2010-02-14 Thread Joshua Judson Rosen
Ben Scott dragonh...@gmail.com writes:
 On Mon, Feb 1, 2010 at 5:14 PM, Joshua Judson Rosen
 roz...@geekspace.com wrote:
  Ralph A. Mack ralphm...@comcast.net writes:
  
   One intriguing characteristic of short messages is that it forces
   non-live discussion into a give-and-take mode resembling live
   conversation ...
 
  So, in other words..., it's yet another IM system?
 
   No, it's not Instant.
 
   (ducking)

I guess that was supposed to be a joke, but it looks like you're
actually *right*

I had forgotten this (maybe blocked or repressed would be a more
apropriate verb), but now I remember that a (non-technical) friend of
mine actually explained her use of *Twitter* in exactly those
terms--she said:

   I'm surprised *you* of all people don't use twitter.
   It's just like instant messenger, but not real-time.

At the time, it didn't any sense to me, so I just discarded that piece
of wisdom: all of the IM systems per se were already `not real-time'
for me, because I'm *connected all the time*.
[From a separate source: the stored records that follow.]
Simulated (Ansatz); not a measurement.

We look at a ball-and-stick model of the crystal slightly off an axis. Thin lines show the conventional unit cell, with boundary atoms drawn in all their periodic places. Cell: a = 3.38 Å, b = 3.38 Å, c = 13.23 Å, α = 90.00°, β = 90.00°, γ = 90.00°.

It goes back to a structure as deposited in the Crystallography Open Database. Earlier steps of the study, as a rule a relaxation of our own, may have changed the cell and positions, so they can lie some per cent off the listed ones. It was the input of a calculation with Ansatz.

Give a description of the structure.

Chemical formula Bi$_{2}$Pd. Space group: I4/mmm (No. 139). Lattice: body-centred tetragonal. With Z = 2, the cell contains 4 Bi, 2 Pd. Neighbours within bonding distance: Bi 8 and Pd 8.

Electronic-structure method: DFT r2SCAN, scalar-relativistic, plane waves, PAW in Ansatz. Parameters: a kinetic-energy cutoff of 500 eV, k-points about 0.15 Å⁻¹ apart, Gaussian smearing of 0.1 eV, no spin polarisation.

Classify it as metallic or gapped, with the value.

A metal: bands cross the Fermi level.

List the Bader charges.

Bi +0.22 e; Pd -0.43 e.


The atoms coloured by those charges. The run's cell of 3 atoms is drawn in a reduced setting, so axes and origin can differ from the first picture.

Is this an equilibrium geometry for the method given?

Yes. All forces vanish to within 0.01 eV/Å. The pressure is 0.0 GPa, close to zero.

I had (and have) been running curses-based IM-clients in a Screen
session on an SSH server for so many *years* that I forgot that most
people don't operate like that: they sign-on when they're at their
computer, sign-off when they get up to go do something else, and don't
have their scrollback or logs (if they even keep logs) available at
all times from all places.

But now, I think, I understand: an IM system that automatically keeps
track of your conversations for you in one place--so that they're
always available wherever you are; and that basically has an `IM
voicemail' (without the `voice', obviously...) is *awesome*.


And now I have an account on identi.ca: http://identi.ca/rozzin


I *still* don't get *Twitter*, though. I just can't make much sense
out of it: I find myself stepping into the middle of conversations,
and only the last phrase uttered is immediately visible. The
`scrollback' is *in the system*, but if I want to read it then I have
to *track it down* *phrase by phrase*, like:

OK, I see he said this in reply to this other person.
The last thing that the other person said was this,
which was in reply to this third person.

... and that all just falls apart if any of the participants have since
moved on to *other* conversations:

The last thing that this third person said was...
part of a different conversation. FAIL.


Identi.ca looks pretty nice, though--there's an in context link that
I can follow to see an entire conversation-thread at once! And there
are actually *threads*! It actually *seems* a lot like a system that
I've wanted to develop for the past decade--if it really is, then I
suppose that I'm elated that someone else found a way to built it for me :)

It looks *sort-of* `like Twitter but less stupid', but really more
`like FaceBook but less insular and hostile and two-faced and creepy'.


Thanks to Ralph for helping me understand :)

-- 
Don't be afraid to ask (λf.((λx.xx) (λr.f(rr.